1. Despair that you'll ever be able to write a short story. This phase can last anywhere from a few hours to half a lifetime.
2. Think up a first line you really like the sound of.
3. Let the first line rattle around in your brain looking for a story to attach itself to.
4. After some weeks of this, decide to take a scientific approach. Figure out the last line that logically pairs with your first line.
5. Try to solve the puzzle of how to get from the first line to the last line. Swim a lot of laps during this stage, because ideas grow in water.
6. Gradually, over the course of a month or two, develop the idea of a path between the lines that's shaped kind of like a story, but without any driving motivation.
7. Keep searching for the missing elements of your story. They're there in the water somewhere if you just keep swimming long enough.
8. Come up with an actual plot that makes sense, more or less. Hooray, the hard part is over! All you have to do now is write it.
9. Realize you still have to write it. Despair anew. Procrastinate for a while.
10. Start writing the first draft. Discover that you're out of practice in putting any old words down because you've spent the past years in revision, obsessing over selecting the perfect words.
11. Take pleasure in the fact that short stories are a whole lot shorter than novels. Look at that, you're already halfway done.

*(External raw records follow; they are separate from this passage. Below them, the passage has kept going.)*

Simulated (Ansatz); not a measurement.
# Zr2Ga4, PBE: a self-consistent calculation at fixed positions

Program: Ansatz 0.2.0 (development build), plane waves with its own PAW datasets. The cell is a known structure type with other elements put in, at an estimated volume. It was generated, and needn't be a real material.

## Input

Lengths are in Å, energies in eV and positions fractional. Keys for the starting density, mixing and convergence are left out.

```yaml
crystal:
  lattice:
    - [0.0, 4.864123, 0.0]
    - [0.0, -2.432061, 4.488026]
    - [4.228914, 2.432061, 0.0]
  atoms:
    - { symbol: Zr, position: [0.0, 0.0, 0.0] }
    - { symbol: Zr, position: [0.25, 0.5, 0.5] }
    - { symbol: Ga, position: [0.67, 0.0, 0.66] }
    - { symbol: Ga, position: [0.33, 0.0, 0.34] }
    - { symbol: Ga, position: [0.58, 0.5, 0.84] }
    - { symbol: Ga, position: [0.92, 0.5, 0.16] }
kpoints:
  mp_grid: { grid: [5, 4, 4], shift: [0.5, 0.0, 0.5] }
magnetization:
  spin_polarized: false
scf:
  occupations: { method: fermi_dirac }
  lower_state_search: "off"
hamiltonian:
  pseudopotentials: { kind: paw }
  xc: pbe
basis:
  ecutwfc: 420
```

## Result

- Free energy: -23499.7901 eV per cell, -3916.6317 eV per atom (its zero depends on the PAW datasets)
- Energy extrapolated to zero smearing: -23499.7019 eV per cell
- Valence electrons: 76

12. Complete the first draft. Congratulations, you wrote a short story! Now you can revise forever.
Good Stuff Out There:
→ At Page-Turner, Thomas Beller considers the relationship between writers and Twitter: "I had always thought of Twitter as being a good place to work out ideas: a place to mull things over in public, and a way of documenting a thought to make it more likely that I would remember it. But is it like a conversation or is it 'talking it out?' Is it a note to oneself that everyone can see, or is it, like iPhone photos, an attempt to offload the responsibilities of memory onto an apparatus that feels like an extension of ourselves because it is always in our hands? I sometimes wonder if I might ever be accused of stealing my own idea."